October 9th, 2023, 13:55

Just joined. I have used a USB enclosure to low-level format a 3TB Toshiba HD that had been part of a 6TB RAID 10. I knew not to care about the speed of the operation. After more than a day of operation, the format process reported that it was canceled at 79%. I did not cancel it. Windows 7 Ultimate 64-bit will let me attempt to run the tool again. Is doing that worth my time, or should I discard the drive? Is the failure to finish the format and the self-cancellation likely due to a failure of a component in the drive itself? A message saying that the drive could not be formatted would have made this clearer to me.

I have space in the desktop cabinet to install this drive which might make the operation run faster, but I hesitate to disturb everything in there since it's already quite crowded.

Re: Low Level Format Tool 4.4 (paid version) cancelled opera

October 9th, 2023, 15:52

What's the goal? Why the need to erase entire LBA space?
Check SMART to see if it reveals issues.

Re: Low Level Format Tool 4.4 (paid version) cancelled opera

October 9th, 2023, 20:44

The objective is simply to make the "failed" drive usable again. I have not lost ANY data. I already bought and installed a replacement for this drive that POST told me had made the array critical and RAIDeXpert rebuilt the array with the new drive. All good!

At the time my friend and I had put the system together, neither of us knew about RaidXpert, so earlier when a drive failed, he had me offload all the data, install a new drive, rebuild the RAID from scratch, and copy all the data back onto it - NIGHTMARE; but it did take care of the problem - twice. I had the old drive which I set aside. Later, I discovered RAIDXpert and the low-level format tool. It seems that a RAID10 can report that a drive has failed, but that doesn't mean it's dead. I ran the tool on the "dead" drive and it was completely successful. I then did a regular format on it and have been using it for simple additional storage ever since. With this new failure, I figured I'd try the same thing, but at 79% the low-level format stopped, and the program reported that the process was canceled. I did not cancel it.

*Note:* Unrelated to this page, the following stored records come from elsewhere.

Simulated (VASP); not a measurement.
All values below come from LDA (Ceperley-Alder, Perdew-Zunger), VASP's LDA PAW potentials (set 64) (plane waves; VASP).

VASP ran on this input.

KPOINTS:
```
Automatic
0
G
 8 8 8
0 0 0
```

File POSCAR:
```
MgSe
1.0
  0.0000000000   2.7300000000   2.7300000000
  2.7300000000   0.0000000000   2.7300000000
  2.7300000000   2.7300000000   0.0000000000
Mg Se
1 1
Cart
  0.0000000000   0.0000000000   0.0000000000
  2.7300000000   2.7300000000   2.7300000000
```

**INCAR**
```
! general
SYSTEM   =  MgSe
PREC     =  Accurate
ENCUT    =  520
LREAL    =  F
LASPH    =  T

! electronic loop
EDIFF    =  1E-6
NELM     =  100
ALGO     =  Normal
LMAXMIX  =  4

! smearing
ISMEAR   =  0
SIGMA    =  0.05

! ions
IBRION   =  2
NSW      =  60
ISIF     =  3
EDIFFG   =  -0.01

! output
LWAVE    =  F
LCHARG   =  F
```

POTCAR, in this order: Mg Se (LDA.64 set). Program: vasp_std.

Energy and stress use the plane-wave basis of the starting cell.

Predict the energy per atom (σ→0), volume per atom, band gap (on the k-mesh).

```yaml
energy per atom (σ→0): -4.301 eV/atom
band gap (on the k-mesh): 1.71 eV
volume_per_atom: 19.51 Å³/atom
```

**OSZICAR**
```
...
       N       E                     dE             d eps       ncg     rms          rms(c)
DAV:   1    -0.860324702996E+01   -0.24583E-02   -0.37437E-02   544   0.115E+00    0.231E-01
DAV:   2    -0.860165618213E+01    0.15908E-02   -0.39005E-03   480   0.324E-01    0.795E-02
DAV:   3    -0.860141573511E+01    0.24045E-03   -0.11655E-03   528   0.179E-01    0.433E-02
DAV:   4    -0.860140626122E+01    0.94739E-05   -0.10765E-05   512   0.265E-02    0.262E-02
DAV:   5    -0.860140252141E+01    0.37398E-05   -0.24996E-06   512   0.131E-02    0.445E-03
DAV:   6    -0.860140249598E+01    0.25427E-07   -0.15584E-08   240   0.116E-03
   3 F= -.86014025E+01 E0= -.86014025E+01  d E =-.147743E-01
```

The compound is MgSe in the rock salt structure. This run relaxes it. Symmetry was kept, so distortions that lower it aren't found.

My question truly is whether or not I should run the low-level format tool on this drive yet again, or is it just so likely that there is a hardware failure in this drive that will cause the low-level format tool to cancel the process yet again? It takes nearly two days to run when it is successful. All I have to do is wait for it and use electricity.

Thank you for your response and interest.